The city wraps me in its arms. The subways take me on an underground journey. Faces pass over me. Their reflections in the dirty windows. My reflection: a sad girl. I am floating, wrapped in the arms of a stranger. This is my home. This is not my home. As the subway shakes and we collide against the rails, against time, against energy, I lose myself. I think of the first time I started living here in the city of my dreams. Not anyone else’s dream. I know this city is most people’s dream. But it’s a different dream for me. Or it was. For me it was about me. I had to do something big. I had lived the immigrant life. I had learned to love two cultures inside me, two parts of me that collide everyday, that want to fight me. I love the parts in me that are different. I love the Farsi I have kept, the mother tongue that I speak, the way I can also write poetically in three languages if I let my heart speak. I also love my dreams in English. I love that it’s still a learning process, that I find new challenges everyday, as a writer, as a bilingual, as a woman. But in order to dream big I had to challenge myself even more. I had to break away from family because I had to feel like I could do it alone. I had to let go of my mother’s hands. My mother, who was with me every step of the way, as we climbed together, as we taught each other how to speak the new language. When I cried, she cried with me, she felt my pain, she told me I could do it, she believed in me. I had to dream big, not just for me, but for her. I dream for my father, the man who made me want to love the America he was in love with. The man who broke away to give me something better. The man who is many years my senior, but who always follows close by, always by my side, always on my side. Many people dream. I made mine come true. I took the city by the fingertips and I hoped to become something. I was in the biggest delusion. I was dreaming bigger than I intended. I dreamed for the wrong reasons. Maybe.

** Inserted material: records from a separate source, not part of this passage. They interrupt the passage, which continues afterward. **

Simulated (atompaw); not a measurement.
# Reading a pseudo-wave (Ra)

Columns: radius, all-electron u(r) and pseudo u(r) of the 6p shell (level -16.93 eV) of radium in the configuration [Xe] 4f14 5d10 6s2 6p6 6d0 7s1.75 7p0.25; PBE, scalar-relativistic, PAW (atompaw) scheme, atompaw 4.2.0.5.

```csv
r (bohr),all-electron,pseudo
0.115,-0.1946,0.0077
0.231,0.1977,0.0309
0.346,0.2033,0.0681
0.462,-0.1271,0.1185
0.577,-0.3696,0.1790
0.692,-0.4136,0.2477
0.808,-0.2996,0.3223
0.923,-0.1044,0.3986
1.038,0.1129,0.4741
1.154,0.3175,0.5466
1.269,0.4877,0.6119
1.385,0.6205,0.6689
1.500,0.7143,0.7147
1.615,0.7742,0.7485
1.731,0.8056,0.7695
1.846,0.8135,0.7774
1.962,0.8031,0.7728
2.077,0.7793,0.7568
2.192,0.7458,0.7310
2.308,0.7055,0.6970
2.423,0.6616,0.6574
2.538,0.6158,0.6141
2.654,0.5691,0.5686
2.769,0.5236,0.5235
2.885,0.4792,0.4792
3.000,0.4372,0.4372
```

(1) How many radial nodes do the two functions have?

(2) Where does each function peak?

The subway takes me underground. Everyday. I am doing the same thing. I am repeating myself, over and over, everyday envisioning that I may be growing. But I am not so sure that I am. I am seeing nothing new anymore. I am just moving, the same, the same. This sameness, this repetition makes me bored, makes me hate myself, makes me feel like I am letting myself down. I have to do something. BIG. I have a gift. It would be insulting to my mother, to my father if I kept living like this. If I became no one. If I did nothing.
What have I become?
I have to take a new route. I have to walk a different street. But then what? What will I see? How will my perspective on life change? How will I become better? How can I help society? What am I supposed to do? Keep writing? To what end? For what cause?
I do not belong. Anywhere. Nowhere on a map, there is nowhere I can point to and say, this, this right here is mine. Nothing is mine. Not Tehran. Not Madrid. Not Virginia. Not New York. Not Brussels. Not Paris. Not the places I visit, not the places I live, not the places I am. I am no one. I am something. I have no home. I am…
When did I stop dreaming? Maybe I took it too far, with this dream. Maybe I have to wake up and change something. Again. Change.
To what end?
The immigration cycle: Dreaming in English
The immigration cycle. The ones who come, again, to start a new life. We have new people in the house, with new dreams. I am seeing it all over again, what they are going through. The first weeks are exciting. There is vibrant energy. Then nostalgia hits, memories are reminisced, bad, uneasy feelings surface. I have been there. I have felt it, in my way. And now they are going to feel it. Those of us who’ve become citizens point them to a direction, give them hope, and help them move forward. This American dream is so bizarre nowadays. These fresh minds who come from an abyss of dictatorship and censorship. They come and write, uncensored. My father says that your homeland is where you are respected, where you are loved. I disagree with my father. I have many homes and while I’ve felt respected, I have also felt alienated and bitter and yet I have called it home. I don’t know if our newcomers have felt alienated yet. This is a cycle. People coming into our house with bigger, broader, more perilous dreams. They come and as soon as they step in, it’s a dream for them. They want to start right away, begin things, write things, dream in English. Meanwhile, I envy them for dreaming in Farsi. I cannot remember the last time I dreamed in my mother tongue. These newcomers want to feel loved right away in a country that doesn’t know them yet. They want to dream for themselves. They want so many things and I am afraid that the excitement will end, that they will soon see flaws, that they will feel desperate. I have felt all kinds of things and don’t want to see them go through those feelings.
Why do we keep dreaming? What happened to our homeland? What happened to us?
I am conflicted, but this conflict is not new, nor is it troublesome. It is something to think about, discuss, and analyze. Perhaps our newcomers will resolve their conflicts before I do, and perhaps then they can help me. I am hopeful for them and I know they will find everything soon. But it will take time. They have to be willing to struggle and go through the pain. They have to learn before they can start dreaming in English.
And I will be here. I will help them. I will hope with them. I will have my dreams in English, converse with them in Farsi. I will be the translator. I will be the interpreter. I will hope that one day we no longer feel obliged to speak a particular tongue, that we can just be ourselves, that something else other than a new land will excite us.